Sunday, August 5, 2007

Why do we all need New Orleans?


Returning to the questions raised in my very first post - what good is this old city and why not just move it upstream, I want to quote from a recent Times-Picayune op-ed, written by Bob Thomas, director of Loyola University's Center for Environmental Communications.

Thomas recently visited the University of Nebraska at Kearney where he attempted to explain the economic and social value of New Orleans to a group of students, but the students' chaparone said he already understood:

"You don't have to convince me how important New Orleans is to Nebraska. I'm a corn farmer. When Katrina hit, we were in the middle of our harvest. We couldn't send our product past New Orleans on the Mississippi, so we filled up our silos.

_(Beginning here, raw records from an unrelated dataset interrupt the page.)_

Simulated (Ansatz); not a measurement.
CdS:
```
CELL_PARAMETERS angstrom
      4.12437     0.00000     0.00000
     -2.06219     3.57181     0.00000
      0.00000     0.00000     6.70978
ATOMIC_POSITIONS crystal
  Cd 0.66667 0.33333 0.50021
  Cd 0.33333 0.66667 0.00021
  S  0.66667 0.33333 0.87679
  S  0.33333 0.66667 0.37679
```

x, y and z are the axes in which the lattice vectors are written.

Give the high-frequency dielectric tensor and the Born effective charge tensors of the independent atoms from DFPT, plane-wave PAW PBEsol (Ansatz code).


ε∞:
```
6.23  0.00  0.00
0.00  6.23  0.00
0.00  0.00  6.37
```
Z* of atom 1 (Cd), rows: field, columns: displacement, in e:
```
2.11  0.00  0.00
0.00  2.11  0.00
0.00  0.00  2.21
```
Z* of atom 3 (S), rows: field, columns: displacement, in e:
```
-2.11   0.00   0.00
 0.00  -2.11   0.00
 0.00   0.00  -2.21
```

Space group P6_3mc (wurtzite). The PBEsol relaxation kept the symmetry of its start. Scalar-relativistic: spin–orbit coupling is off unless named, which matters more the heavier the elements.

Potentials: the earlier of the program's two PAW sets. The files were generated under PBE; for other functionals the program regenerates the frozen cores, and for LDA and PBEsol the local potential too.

About the time they were full, the bottom fell out of the market, and we lost our year's income."
Thomas itemized reasons other states' residents might care about Southern Louisiana:

  1. the port receives 30 percent of all oil coming into the country
  2. 40 percent of U.S. commercial fisheries reside in its wetlands - including the largest crop of oysters and half of U.S. shrimp
  3. $1.7 billion in sugar and $235 million in rice shipped
  4. a $30 billion economic impact and 240,000 jobs
  5. its unique cultural heritage
  6. the incredible food
"Steve Cheramie, a Houma Indian from Point-aux-Chen, says his tribe defines itself in terms of the place it lives," Thomas wrote in the Picayune. "He believes that if the land where he lives sinks beneath the sea, the Houma will cease to exist s a people."

"I believe most citizens of south Louisiana feel the same way. If we lose our way of life, the place we live, we will not be the same people, and America will have lost its most unusual geographic and demographic area," Thomas eloquently put it.